The Masters of My Eyeballs
Monday, November 19, 2012 at 11:11PM
NATHANIEL R in Holy Motors, Joaquin Phoenix, Leos Carax, Oscars (12), P.T. Anderson, PSH, Reviews, The Master, religiosity

I like getting lost at the movies. I live for the moments when you dive into the blue box. Ever since Mulholland Drive, that's what I've called that delirius feeling. That's when a movie with a tractor beam size pull just sucks you in until you're fully immersed in its world. Sometimes it's only for a moment. Sometimes it happens in fits and starts. With masterpieces it can last for the whole running time once you've stopped resisting. In these moments we've left the movie theater behind; the projectionist isn't the only one projecting.

Paul Thomas Anderson movies usually give me just this blue box sensation. I ate at the diner in Hard Eight. I hung out on porn sets and called Julianne mommy while high on coke in Boogie Nights. In There Will Be Blood I fell right in the oil well with Daniel Day-Lewis but only one of us emerged again after that prologue. I even lost myself a time or two in Punch-Drunk Love flights of rage and whimsy. 

 THE MASTER and HOLY MOTORS after the jump

The Master
The Master
's opening sequences, light on the dialogue and heavy with sexual tension, and its eventual structural inscrutability combined with the pathologically anti-social vibe coming off of Joaquin Phoenix might suggest an ideal blue box opportunity. If you want to engage with The Master at all, you have to dive in and let its currents and waves toss you about. It's no accident, of course that Joaquin Phoenix's "Freddie" is a sailor. And though the repeated (and dazzling) soulful shots of water at the bow -- which I came to think of as interludes and chapter marks -- are peaceful, they're lying. The Master is dangerously violent at every turn, whether Freddie is popping off or The Master (Philip Seymour Hoffman) and his wife (Amy Adams) are forcibly rewiring Freddie's brain with little worry about whether it will function properly again. The only anesthesia is alcohol and Freddie will have lots of it please.

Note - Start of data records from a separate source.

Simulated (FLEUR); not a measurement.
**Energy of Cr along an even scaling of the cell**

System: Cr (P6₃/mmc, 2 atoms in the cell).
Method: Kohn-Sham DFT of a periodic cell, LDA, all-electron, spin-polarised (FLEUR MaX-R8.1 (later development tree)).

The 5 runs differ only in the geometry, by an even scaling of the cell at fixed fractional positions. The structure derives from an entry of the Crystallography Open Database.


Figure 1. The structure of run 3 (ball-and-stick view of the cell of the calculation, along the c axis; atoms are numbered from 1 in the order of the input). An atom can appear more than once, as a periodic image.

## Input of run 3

It's also no accident that Freddie's last name is "Quell" and that the thematic battles are all about control. The most fascinating aspect of The Master is that to control himself, Freddie is asked at (nearly) every turn to suppress his core instincts. Or he is told to surpress his more animal instincts verbally but encouraged emotionally to succumb to them (a sly note in Philip Seymour Hoffman's work). In order to master himself Freddie must essentially hand the reigns over to someone else. Every Master must have his subjects.

Though I admire The Master's bounteous ambition I found myself unable to fully swim along. I struggled to see its core identity as it flipped channels between the creation of cult and disciples, the psychological study of Freddie, and its larger thematic ideas. It refused to take full shape which is a pity since the hypnotic star turn at its core is so distinct. Joaquin's Freddie is all hunched shoulders, jutting elbows, head tilts, and erratic movements both emotionally and physically is. It's a portrait of discomfort that's so painful and funny and fascinating that it becomes a movie unto itself. And perhaps it should have stayed that way. In the movie's strongest scenes -- like a long seminar at a disciples house (Laura Dern, sinfully underused) which forces Freddie center stage to perform a monotonous exercize for hours and a scene in which Freddie imagines the disciples nude as The Master drunkenly sings -- its separate agendas are all working brilliantly together but more often than not they seemed to be at cross purposes or too thick and deep into theme to breathe. 

 

HOLY MOTORS
France's controversial Leos Carax (of Pola X and Lovers on the Bridge fame) has been gone from screens even longer than Paul Thomas Anderson but his latest film Holy Motors would sure make a fascinating double feature with The Master.  The Master spends hours trying to rewire Freddie's identity but Freddie keeps snapping back, ever the same, a fixed identity. Monsieur Oscar, the actor protagonist of Holy Motors, is his polar opposite, shape shifting so dramatically on his "assignments" -- that he seems to have no identity at all... let alone a fixed one. As with most films that use a vignette structure, Holy Motors is an uneven or at least a schizophrenic experience but it's a fascinatingly inscrutable one with thrilling impulses. I was fighting sleep when I saw it (not the movie's fault) but at various points I was terrrified that it would abandon Monsieur Oscar altogether, our only connection -- however tenuous -- to the film's narrative and then where would we be? Lost on city streets with no map to get back to the movie theater we started in.

(In short I dove in the blue box at least a couple of times.)

 

The Master Grade: B- (Yes, it's my least favorite Paul Thomas Anderson film. But still worth grappling with)
Oscar Hopes: Joaquin Phoenix is a deserving Oscar contender in Best Actor and one assumes that Philip Seymour Hoffman might join him in Supporting Actor. I'm less bullish on Amy Adam's chances since her character is the least developed. I imagine Screenplay is possible but, given the film's trouble finding an audience and more respect than outright love surrounding it in conversations, other nominations seem unlikely. I'd love to think Cinematography is a possibility...
Holy Motors Grade: B+ (though I should see it again due to the sleep) 
Oscar Chances: LOL! Though we should note that Kylie Minogue has a wonderful scene in which she sings an original song and that would be an awesome choice for that category. Not that they don't get wax in their ears when awesome choices start spinning for them.